Friday, December 28th, 2012
Hundreds of American families were stunned and saddened to learn Friday that Russian President Vladimir Putin has signed a bill that would ban adoption of Russian children by Americans. According to CNN.com, Russia is the third most popular country for Americans who pursue foreign adoption, behind China and Ethiopia. From CNN’s report:
The U.S. State Department said it “deeply regrets” the new Russian law.
“The Russian government’s politically motivated decision will reduce adoption possibilities for children who are now under institutional care,” it said in a statement. “We are further concerned about statements that adoptions already underway may be stopped and hope that the Russian government would allow those children who have already met and bonded with their future parent to finish the necessary legal procedures so that they can join their families.”
Parents.com’s GoodyBlog posted an analysis of the complex, delicate situation and the depth of its impact for American families.
If you look back, there have been rumblings of a ban for the past several years. Russian officials are angry about the 19 Russian children who died in the care of adoptive parents here in the U.S. (as they should be), and are concerned that some children have ended up in institutions here, after their parents deemed them too difficult to manage. And when Torry Hansen sent her son back to Russia in 2010, after she deemed him “dangerous” to her family, Russia halted all adoptions until some major diplomacy smoothed things over. But this new move, in retaliation for an American law that proposed sanctions against human rights violators from Russia, seems like it will be much harder to undo.
The biggest tragedy of this ban is that it means that 1,000 more children each year will join the 700,000 other orphans currently wasting away in Russian orphanages, with no opportunity to join a family. (Children only become available for international adoption in Russia if there’s no one available in the country to adopt them.) The effects of institutionalization are well documented—including problems attaching and developing relationships with others, and pervasive developmental delays. These are the kinds of things that the support of a loving family can help a child overcome. But these kids will never have that possibility, thanks to a government that’s all too willing to sacrifice the lives of these children out of spite for an unpopular American law, the Magnitsky Act.
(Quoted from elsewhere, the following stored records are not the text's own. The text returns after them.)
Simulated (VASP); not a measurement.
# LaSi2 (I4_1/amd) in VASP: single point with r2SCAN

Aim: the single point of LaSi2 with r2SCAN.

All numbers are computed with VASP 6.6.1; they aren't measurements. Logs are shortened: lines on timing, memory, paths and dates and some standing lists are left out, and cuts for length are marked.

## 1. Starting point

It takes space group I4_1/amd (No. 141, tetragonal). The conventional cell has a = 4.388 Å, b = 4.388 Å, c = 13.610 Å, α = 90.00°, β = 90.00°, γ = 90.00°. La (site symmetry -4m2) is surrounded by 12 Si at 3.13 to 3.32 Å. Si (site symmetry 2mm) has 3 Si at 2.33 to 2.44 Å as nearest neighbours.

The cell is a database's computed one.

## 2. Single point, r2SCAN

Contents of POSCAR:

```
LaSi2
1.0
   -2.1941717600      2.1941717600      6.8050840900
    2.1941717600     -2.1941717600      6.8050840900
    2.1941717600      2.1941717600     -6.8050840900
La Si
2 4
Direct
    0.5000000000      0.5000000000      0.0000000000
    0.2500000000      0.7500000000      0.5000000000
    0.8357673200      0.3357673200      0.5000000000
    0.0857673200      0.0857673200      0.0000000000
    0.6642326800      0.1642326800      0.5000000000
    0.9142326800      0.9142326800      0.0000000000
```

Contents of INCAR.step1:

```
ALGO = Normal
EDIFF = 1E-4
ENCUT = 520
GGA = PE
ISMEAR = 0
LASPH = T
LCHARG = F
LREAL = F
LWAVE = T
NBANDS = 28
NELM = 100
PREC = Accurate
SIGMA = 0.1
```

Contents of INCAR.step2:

Friday, December 28th, 2012
Russian President Vladimir Putin said Thursday that he would sign a ban on the adoption of Russian children by American families. Earlier this month, the Russian Parliament voted to institute the ban, but Putin had not confirmed his view of the measure. This week’s news would mean, in the short term, that 46 children whose adoptions by American parents were nearly complete, would be blocked from being adopted at the 11th hour. More from The New York Times:
United States officials have strongly criticized the measure and have urged the Russian government not to enmesh orphaned children in politics.
“It is misguided to link the fate of children to unrelated political considerations,” a State Department spokesman, Patrick Ventrell, said on Wednesday before Mr. Putin announced his decision.
Internally, however, Obama administration officials have been engaged in a debate over how strongly to respond to the adoption ban, and are trying to assess the potential implications for other aspects of the relationship between Russia and the United States. The United States, for example, now relies heavily on overland routes through Russia to ship supplies to military units in Afghanistan, and has enlisted Russia’s help in containing Iran’s nuclear program. The former cold war rivals also have sharp disagreements, notably over the civil war in Syria.
Until Thursday, these larger considerations, along with the possibility that Mr. Putin might veto the adoption bill, seemed to forestall a more forceful response from Washington.
The ban is set to take effect on Tuesday, and some senior officials in Moscow said they expected it to have the immediate effect of blocking the departure of 46 children whose adoptions by American parents were nearly completed. Adoption agency officials in the United States who work regularly with Russian orphanages said they expected the number of families immediately affected by the ban to be far larger, about 200 to 250 who have already identified a child that they plan to adopt.
Image: Vladimir Putin, via Mark III Photonics / Shutterstock.com
Thursday, December 20th, 2012
A vote by the Russian Parliament Wednesday threatened to put an end to the adoption of Russian children by American families. The nearly unanimous vote, which shocked the thousands of American families who have adopted–or hope to adopt–children from Russia, is apparently in retaliation for a recent measure approved by President Obama that seeks to punish Russian citizens who are accused of violating human rights. From The New York Times:
The vote in the Duma was 400 to 4, with 2 abstentions, and the enthusiasm among lawmakers showed a rare split at the highest levels of the Russian government. Several senior officials had spoken out against the ban, including some, like the foreign minister, Sergey V. Lavrov, who are known for relatively hawkish views in dealing with the United States.
Mr. Putin has said that Russia must respond to the new American law, but he has not yet expressed his view on banning adoptions outright. He will almost certainly be asked about it at a news conference Thursday.
The bill still faces two more legislative votes, and even before he decides to sign or veto it, Mr. Putin is likely to have huge sway over the bill’s final form when it emerges from Parliament.
If Mr. Putin allows the bill to go forward, it will be the most forceful anti-American action of his new term, undoing a bilateral agreement on international adoptions that was ratified just this year and crushing the aspirations of thousands of Americans hoping to adopt Russian orphans. More than 45,000 such adoptions have taken place since 1999.